2. A fuel pressure regulator assembly for regulating the pressure of fuel being supplied to associated fuel metering means downstream thereof, said fuel pressure regulator assembly comprising first and second chamber means, pressure responsive movable diaphragm means forming a common wall of and between said first and second chamber means, first inlet means for communicating between said first chamber means and associated fuel pumping means, passage means for supplying unmetered fuel at a regulated pressure from said first chamber means to said fuel metering means, fuel throttling valve means effective for variably throttling the flow of fuel at a superatmospheric pressure from said associated fuel pumping means to said first chamber means, fluid pressure transmitting passage means effective for communicating between said second chamber means and a source of reference pressure, actuator means operatively connected to said pressure responsive movable diaphragm means effective for operatively engaging said fuel throttling valve means as to be capable of causing said throttling valve means to move toward and away from a closed position, resilient means normally urging said actuator means in a direction whereby said actuator means would be effective for causing said fuel throttling valve means to move to a more fully opened position, return conduit means, said return conduit means being effective for communicating between said first chamber means and an area upstream of and in fluid circuit with said associated fuel pumping means, and baffle means situated within said first chamber means as to serve to separate fuel vapors from the fuel within said first chamber means and permit said fuel vapors to flow into said return conduit means.

3. A fuel pressure regulator according to claim 2 wherein during use said regulator is positioned as to have at least a major portion of said first chamber means at an elevation higher than said second chamber means.

4. A fuel pressure regulator according to claim 2 wherein said return conduit means communicates with said first chamber means at an upper portion thereof, and wherein said first inlet means communicates with said first chamber means at another upper portion thereof.

5. A fuel pressure regulator according to claim 2 wherein said return conduit means communicates with said first chamber means at a first upper portion thereof, wherein said first inlet means communicates with said first chamber means at a second upper portion thereof, and wherein said baffle means circumscribes both of said first and second upper portions.
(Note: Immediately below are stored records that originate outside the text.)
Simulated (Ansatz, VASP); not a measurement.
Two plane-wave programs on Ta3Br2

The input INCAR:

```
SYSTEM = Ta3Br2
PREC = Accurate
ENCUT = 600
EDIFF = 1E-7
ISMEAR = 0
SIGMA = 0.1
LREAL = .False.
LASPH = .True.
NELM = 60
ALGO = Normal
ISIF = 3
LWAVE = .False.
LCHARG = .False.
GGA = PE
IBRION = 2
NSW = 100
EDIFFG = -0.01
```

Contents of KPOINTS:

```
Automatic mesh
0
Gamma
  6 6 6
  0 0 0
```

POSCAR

6. A fuel pressure regulator according to claim 2 wherein said baffle means serves to define first and second chamber portions within said first chamber means, wherein said return conduit means and said first inlet means each communicates directly with said first chamber portion, wherein said flow of flue as is throttled by said throttling valve means flows into said second chamber portion after flowing through said first chamber portion, and wherein said passage means for supplying unmetered fuel at a regulated pressure communicates directly with said second chamber portion.

7. A fuel pressure regulator according to claim 2 wherein said baffle means is turbular and of a generally conical configuration, wherein said baffle means comprises first and second ends, wherein said first end generally circumscribes both said first inlet means and said return conduit means at locations where each of said first inlet means and said return conduit means communicates with said first chamber means, and wherein said actuator means extends through said second end of said baffle means.